My brain is capable of a lot, and a heck of a lot more than I actually use. But I now know a few things about how to use my brain more effectively, thanks to David Rock, and his new book The Brain at Work.
A management consultant with an insatiable interest in the “why” of things, Rock has made accessible the latest key findings of the top neuroscientists on how our brains function, when they function best, and why it’s not a good idea to drive while your cell phone is glued to your ear (thankfully, outlawed in Vancouver just in time for the 2010 Olympics).
My Biggest Takeaway: My Inner-Net functions only as well as what I ask of it, and most important, WHEN I ask it.
Some of the main ideas in Rock’s book struck me as true intuitively; “I knew that” on some level before. And now I know why, which means I have no more excuses!
For example, I bet you already know the value of planning out your day’s priorities before the day starts, or before beginning a project. Did you know that is because “planning” activities take up an enormous amount of the brain’s energy? And if you try to do anything so absorptive as planning after attending to your email, it’s incredibly difficult primarily because the frontal cortex has already been too taxed? Again, you may have experienced this, but you’ll know why from Rock’s book, and have no more excuses for allowing email to be your first priority!

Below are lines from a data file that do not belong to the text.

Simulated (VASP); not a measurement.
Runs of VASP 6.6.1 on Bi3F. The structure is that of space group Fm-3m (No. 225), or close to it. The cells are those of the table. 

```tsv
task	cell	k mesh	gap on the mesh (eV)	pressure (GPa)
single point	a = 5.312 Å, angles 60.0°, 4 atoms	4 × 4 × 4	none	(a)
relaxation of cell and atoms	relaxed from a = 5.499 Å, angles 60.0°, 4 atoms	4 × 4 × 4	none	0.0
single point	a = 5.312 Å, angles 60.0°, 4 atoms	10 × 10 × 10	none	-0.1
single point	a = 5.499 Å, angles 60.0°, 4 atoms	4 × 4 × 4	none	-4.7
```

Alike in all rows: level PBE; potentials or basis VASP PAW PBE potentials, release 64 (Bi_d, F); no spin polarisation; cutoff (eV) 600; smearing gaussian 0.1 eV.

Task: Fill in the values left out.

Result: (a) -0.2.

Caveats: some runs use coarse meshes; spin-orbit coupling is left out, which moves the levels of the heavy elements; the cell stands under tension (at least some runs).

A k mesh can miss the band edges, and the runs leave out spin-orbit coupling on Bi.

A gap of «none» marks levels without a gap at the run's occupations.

In fact, my favourite take-away from The Brain at Work is to “Prioritize Prioritizing”. I shared that phrase in a workshop recently, and at the end, one manager said that it fundamentally changed how he will structure his day! He could see how his best work with his team comes from prioritizing, and that even though it “takes time”, it takes so much fresh brain power that it needs to be the TOP priority.
Addendum: You’ve probably heard me talk about the value of investing time in preparing for your influencing and negotiation conversations – this type of planning contributes up to 80% of your outcomes!
These findings illuminate WHY you want to PRIORITIZE your negotiation planning & preparation, and find some quiet time away from minutiae and get your thoughts out on paper!